Google Chairman Eric Schmidt testified that Jonathan Schwartz, who started… (Scott Olson, Getty Images )
Google Inc. Chairman Eric Schmidt testified that his company developed the Android operating system using the Java programming language after partnership talks with Sun Microsystems Inc. fell through and Sun made no demand for a license to use Java.
Sun sought $30 million to $50 million and tight control over Java's use for Android, Schmidt told jurors Tuesday in federal court in San Francisco during Oracle Corp.'s trial against Google. When deal negotiations fell through in 2006, Google built the Android software for mobile devices using aspects of the Java platform without infringing on Sun's intellectual property, he said. Oracle now owns Java.
Schmidt said that based on his understanding of Sun's licensing requirements for Java, Google's use of the programming language's tools in Android without a license was "permissible" and "legally correct." He said Jonathan Schwartz, who started as Sun's chief executive in April 2006, never asked the search engine operator to take a license.
Oracle is seeking $1 billion in damages and a court order blocking sales of Android devices unless Mountain View, Calif.-based Google pays for a license. The operating system runs on more than 300 million smartphones.
"Schwartz didn't express any concerns about the use of Java?" Robert Van Nest, Google's lawyer, asked Schmidt today. "Did he complain?"
"He did not," said Schmidt, a former chief technical officer at Sun who was the primary executive in charge of Java.
"Did he tell you that you needed a license to use Java's APIs" or application programming interfaces? Van Nest asked.
"He did not," Schmidt said.
Google plans to call Schwartz as a witness, according to a court filing.

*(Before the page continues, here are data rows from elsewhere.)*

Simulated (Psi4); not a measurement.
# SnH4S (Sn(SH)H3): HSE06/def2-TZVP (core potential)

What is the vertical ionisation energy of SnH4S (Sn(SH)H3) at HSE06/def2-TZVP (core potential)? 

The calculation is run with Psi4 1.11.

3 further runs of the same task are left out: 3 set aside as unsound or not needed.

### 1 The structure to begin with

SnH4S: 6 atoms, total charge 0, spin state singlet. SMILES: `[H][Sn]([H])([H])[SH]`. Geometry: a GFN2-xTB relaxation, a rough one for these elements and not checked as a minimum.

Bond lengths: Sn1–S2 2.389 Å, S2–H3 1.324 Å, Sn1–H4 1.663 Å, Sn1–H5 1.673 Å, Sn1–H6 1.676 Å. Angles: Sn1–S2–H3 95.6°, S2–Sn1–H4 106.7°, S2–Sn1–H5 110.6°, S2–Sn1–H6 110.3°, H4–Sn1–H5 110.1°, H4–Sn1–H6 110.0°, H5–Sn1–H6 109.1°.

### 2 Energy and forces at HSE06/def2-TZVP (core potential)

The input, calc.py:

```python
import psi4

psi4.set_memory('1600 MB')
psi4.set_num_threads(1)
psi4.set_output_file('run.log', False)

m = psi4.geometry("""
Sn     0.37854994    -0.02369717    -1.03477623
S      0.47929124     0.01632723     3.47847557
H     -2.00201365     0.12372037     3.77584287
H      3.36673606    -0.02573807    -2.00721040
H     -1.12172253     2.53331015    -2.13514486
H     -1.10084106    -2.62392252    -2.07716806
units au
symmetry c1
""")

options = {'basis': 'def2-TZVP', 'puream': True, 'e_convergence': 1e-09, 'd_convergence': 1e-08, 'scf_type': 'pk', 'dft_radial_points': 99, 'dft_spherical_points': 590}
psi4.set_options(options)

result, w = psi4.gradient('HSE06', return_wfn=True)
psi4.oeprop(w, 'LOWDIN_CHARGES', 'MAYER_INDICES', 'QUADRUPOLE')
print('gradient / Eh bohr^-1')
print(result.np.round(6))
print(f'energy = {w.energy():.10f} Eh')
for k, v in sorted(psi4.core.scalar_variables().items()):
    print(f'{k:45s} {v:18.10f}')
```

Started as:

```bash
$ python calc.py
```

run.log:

Schmidt said Sun co-founder Scott McNealy saw the Android partnership with Google as a way to boost revenue.
"He understood the benefit of having a billion users," Schmidt testified. "I took that to mean he wanted money."
McNealy said in an e-mail shown to the jury that he supported "taking a risk with Java" to develop open source smartphone software. "I just need to understand the economics," McNealy said.